Monday, Jan. 14, 1946

Brooklyn Primitive

One-eyed Israel Litwak. a stocky little grey-fringed man, was too old to make furniture any more. At 68. he was not even up to varnishing, and so he lost his job. "Then," he recalls, "all of a sudden came out of me an artist!"

This week the Russian-born Brooklyn cabinetmaker was 78, and on his way to minor fame in the screwball wing of primitive (self-taught) art. Fifteen of his "primitives" were on exhibit in a Manhattan gallery and selling well, at $300-$750 apiece.

Litwak is already hankering after the mantle of famed Primitive Henri Rousseau (1844-1910), the Parisian customs inspector who retired to paint leafy jungle fantasies, without ever having seen a jungle. Says Litwak of Rousseau: "Plenty to criticize, but all right." He prefers him to Pittsburgh's late John Kane, long considered the No. 1 U.S. primitive, who painted fussy toy trains and muscular self-portraits. Nowadays the field is crowded with such deliberate amateurs as upstate New York's 85-year-old "Grandma" Moses (TIME, Oct. 21, 1940) and fellow Brooklynite Morris Hirshfield, 73-year-old retired slipper manufacturer who paints nudes with bas-relief noses and lions with custom-tailored, button-on manes.

Like most contemporary primitives, Litwak is a far less sophisticated artist than the Cro-Magnon whose paintings, the earliest known, were found in a cave at Altamira,. Spain. The caveman's graceful, seemingly off-hand study of a charging bison was obviously true to life but Litwak's view of the Metropolitan Museum (see cut) is just as obviously a cockeyed, childlike impression, painted with the cramped, awkward care of an adult artisan. Explains Artist Litwak, whose colors are as hot and heavy as a fur coat in June: "I must have everything correct, just so."
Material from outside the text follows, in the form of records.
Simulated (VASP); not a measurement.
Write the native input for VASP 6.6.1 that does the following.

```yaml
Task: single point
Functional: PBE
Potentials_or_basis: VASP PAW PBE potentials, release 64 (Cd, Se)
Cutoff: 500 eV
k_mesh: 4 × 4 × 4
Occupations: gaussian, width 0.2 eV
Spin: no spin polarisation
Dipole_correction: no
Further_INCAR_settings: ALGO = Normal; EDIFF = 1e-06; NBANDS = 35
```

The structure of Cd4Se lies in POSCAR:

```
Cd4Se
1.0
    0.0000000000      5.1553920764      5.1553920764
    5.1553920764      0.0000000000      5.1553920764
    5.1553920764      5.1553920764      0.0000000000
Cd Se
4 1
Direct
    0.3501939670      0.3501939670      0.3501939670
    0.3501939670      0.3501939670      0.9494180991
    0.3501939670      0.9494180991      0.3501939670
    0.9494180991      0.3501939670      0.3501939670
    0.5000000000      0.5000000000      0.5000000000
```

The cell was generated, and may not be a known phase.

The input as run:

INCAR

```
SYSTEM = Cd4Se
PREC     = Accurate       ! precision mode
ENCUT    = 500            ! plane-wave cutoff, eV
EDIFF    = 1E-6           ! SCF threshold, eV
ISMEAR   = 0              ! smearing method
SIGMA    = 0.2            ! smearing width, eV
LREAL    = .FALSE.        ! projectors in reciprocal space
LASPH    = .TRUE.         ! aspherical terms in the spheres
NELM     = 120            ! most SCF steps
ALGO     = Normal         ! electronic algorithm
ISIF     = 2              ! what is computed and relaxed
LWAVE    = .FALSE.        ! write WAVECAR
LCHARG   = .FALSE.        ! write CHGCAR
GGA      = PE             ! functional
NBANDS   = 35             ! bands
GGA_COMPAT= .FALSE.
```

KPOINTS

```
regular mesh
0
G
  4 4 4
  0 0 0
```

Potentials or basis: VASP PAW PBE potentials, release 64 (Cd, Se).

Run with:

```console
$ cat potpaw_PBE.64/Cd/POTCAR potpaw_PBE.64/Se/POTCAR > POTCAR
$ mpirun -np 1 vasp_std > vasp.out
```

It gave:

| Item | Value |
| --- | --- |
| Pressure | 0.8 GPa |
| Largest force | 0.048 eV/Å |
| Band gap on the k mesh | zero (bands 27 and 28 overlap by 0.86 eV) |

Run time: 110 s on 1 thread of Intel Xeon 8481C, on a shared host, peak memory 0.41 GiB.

Litwak started drawing pictures in crayon, later turned to oils because, he says, "the public is not used yet to crayon work."

But oils are less convenient for Litwak: his landlady in Brooklyn hates the smell of turpentine, and refuses to let him paint with the windows shut. Litwak's solution is simply to sketch his compositions on canvas in the winter, and color them in when summer comes and the windows can be left open.